Novalis Chairman: This is your last chance! Stop this madness now! |
- Disappointed by the Motive: As quoted in Motive Misidentification, Ratchet and Clank assumed that Drek was a Well-Intentioned Extremist who was genuinely trying to help his people at any cost. Nope. He's a Corrupt Corporate Executive who's Only in It For the Money. The two have to choke back their disgust at this.
- The Dragon: The Robot Lieutenant is this to Drek early on in the game, but he promptly disappears after the duo encounter him in the logging site on Eudora and gets replaced by Qwark.
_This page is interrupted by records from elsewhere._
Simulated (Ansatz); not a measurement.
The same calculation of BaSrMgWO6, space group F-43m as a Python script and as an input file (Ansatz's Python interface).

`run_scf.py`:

- Early Installment Weirdness:
- The game is much more of problem solver/platformer than its sequels. It also has a much Lighter and Softer tone along with a rather political, anti-Capitalist, tone instead of the Space Opera feel that the brand would later settle into.
- The game's weapons are rather straightforward, compared to the more outlandish sci-fi weapons that would come to define the brand in later years. There's also no ability to upgrade the weapons through repeated usage.
- Not only does Ratchet have a different voice (Mike Kelly instead of James Arnold Taylor), he's a Half-Dressed Cartoon Animal and a proper Jerkass instead of the fully-clothed Deadpan Snarker of later games.
- Quark is a lot craftier than modern audiences are used to. And genuinely evil.
- Much of the boosts that Clank bestows on Ratchet that come standard in later games have to be earned here. The game also makes use of Cash Gates, unlike other games where it's straightforward enough to farm bolts.
- The game doesn't allow Ratchet to strafe or lock onto enemies while moving.
- Ratchet and Clank keep replacing their ship for a faster model. In subsequent games, they tend to acquire a ship in the prologue (or in the cases of Ratchet & Clank: Up Your Arsenal and Ratchet & Clank Future: A Crack in Time, use the same ship as the previous game) and use it throughout the entire game.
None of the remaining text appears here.